Search code examples
pysparkontologypalantir-foundryfoundry-code-repositories

Palantir-Foundry - Use 'context' in a python transform fails


I would like to compare data coming from a fusion sheet with data integrated in an object type; while users are able to update and create data in Object Explorer, I need to compare with the writeback dataset's data.

The writeback dataset can't be an input in a transform where the output is the related backing dataset: it raises a circular dependency error.
So I tried to read the writeback dataset from the context, using something like this:

@transform(
    my_fusion=Input("fusion_dataset_path"),
    my_output=Output("backing_dataset_path")
)
def my_compute_function(my_input, my_output, ctx):
    my_writeback = ctx._foundry.input("write_back_dataset_path", branch="master")
    my_df = ... # All controls come here
    my_output.write_dataframe(my_df) 

The problem is that it's not accepted because of an error:

ValueError: Could not find resource with path write_back_dataset_path

I do not understand why it fails in this case, while I already used this kind of syntax for other transforms.
Thanks in advance for your help.


Solution

  • After several searches and attempts, I went to the conclusion that this is just NOT possible.

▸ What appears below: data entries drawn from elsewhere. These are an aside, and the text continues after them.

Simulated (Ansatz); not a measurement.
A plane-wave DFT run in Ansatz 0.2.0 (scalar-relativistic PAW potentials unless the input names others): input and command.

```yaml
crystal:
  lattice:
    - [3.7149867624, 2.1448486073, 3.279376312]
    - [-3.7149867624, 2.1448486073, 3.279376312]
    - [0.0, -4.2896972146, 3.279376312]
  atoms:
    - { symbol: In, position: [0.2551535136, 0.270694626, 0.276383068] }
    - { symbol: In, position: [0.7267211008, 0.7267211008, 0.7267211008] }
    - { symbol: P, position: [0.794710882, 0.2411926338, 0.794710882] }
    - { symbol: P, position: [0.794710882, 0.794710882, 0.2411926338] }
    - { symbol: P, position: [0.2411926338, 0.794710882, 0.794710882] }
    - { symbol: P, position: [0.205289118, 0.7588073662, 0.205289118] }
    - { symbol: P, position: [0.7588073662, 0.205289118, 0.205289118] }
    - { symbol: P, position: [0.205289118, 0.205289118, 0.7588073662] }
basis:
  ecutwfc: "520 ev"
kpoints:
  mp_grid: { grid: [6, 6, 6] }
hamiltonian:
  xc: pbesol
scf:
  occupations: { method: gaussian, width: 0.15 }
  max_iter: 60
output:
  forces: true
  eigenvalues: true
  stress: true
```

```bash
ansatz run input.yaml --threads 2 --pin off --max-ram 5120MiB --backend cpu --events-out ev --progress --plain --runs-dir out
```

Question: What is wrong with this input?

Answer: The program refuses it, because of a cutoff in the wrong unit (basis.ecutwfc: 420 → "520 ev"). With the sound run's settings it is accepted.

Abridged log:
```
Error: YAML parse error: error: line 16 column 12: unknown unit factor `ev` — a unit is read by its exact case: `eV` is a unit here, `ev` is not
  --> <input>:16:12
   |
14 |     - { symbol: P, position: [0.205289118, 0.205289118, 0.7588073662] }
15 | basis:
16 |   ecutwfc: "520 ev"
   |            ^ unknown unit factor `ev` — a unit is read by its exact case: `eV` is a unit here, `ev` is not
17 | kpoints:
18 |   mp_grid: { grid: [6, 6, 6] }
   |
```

    There are 2 ways to involve a dataset in a transform: either declare it as input or output, or open it as part of the context. Neither option is allowed:

    • A writeback dataset cannot be used as an input if it's related backing dataset is the output, it raises a circular dependency error. And this is checked at repository level, which means you can't use intermediate datasets. In this case, setting it as an output does not make sens
    • A writeback dataset is not part of a repository context, because the repository is not the owner: a writeback is managed by Ontology process, Ontology is 'responsible' for building it.

    I finally found a workaround for my problem: the validation process is run twice: a first time it leads to a 'technical' dataset that the user do not see, where all updates are applied. Then a second time to build the output dataset, that the user sees. He applies changes on it and they are replicated on the first one, to allow this second validation process to run again and validated the edited data. All of this is based on action types and Workshop for the user interface.